My name is Virgilio Rubini and I originally graduated as a computer engineer after immigrating to Canada from Peru. However, after going back to Peru for a while and opening a small business, I found my passion as an entrepreneur.
As a newly self-professed entrepreneur-wannabe, I enrolled in graduate school and took masters-level classes in Entrepreneurship to get a stronger understanding and feel for the business world.
Meanwhile, my mother left her accounting job and followed her passion to start a small chocolate shop in her basement. As she traveled the world, she learned of recipes, techniques, and procedures to consistently improve her business. She continued to grow the business, from purchasing a few molds to brand new equipment. It seemed as though she almost had a semi-industrial factory in her basement!
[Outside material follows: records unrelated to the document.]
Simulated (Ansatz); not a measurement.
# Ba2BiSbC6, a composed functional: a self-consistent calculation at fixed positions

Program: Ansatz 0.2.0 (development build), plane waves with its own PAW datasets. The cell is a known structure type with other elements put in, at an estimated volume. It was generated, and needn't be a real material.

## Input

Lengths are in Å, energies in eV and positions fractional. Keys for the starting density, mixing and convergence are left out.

This is where I came in. I looked at different venues, but I decided that I wanted to be in the consumables industry because I’d be dealing with on ongoing purchases. So, I looked into how I could take it from a mom-and-pop shop to expanding it into something more.
Chocostyle started growing significantly in 2007 and in 2008 when we financed some leases to open up retail shops with bigger production space. However, in 2008 as you know, the economic downfall did us no favors. Chocolates are a luxury item and luxury items are the first ones that consumers stop buying in hard economic times. We really had to focus on what we were doing and manage our assets, cash flow and inventory.
It was imperative that we took note of what we had in stock, what we were going to produce, how we were producing all while keeping tabs on everything. Our situation is even more unique since the chocolate we buy gets melted down (it’s not like a traditional business where you buy an item, sell an item and simply rebuy more).
We’ve tried many softwares in the past, and we found it very difficult to put in the required effort to make them work the way we needed. In 2008-2009 we decided to shift our focus and stay with just one retail shop and center our attention on wholesaling. It was during this transition that we found inFlow.
Before inFlow, our systems were working half-half and our old POS (point of sale) system was slow. We also needed to separate our accounting documents from our inventory control and to help process items more efficiently.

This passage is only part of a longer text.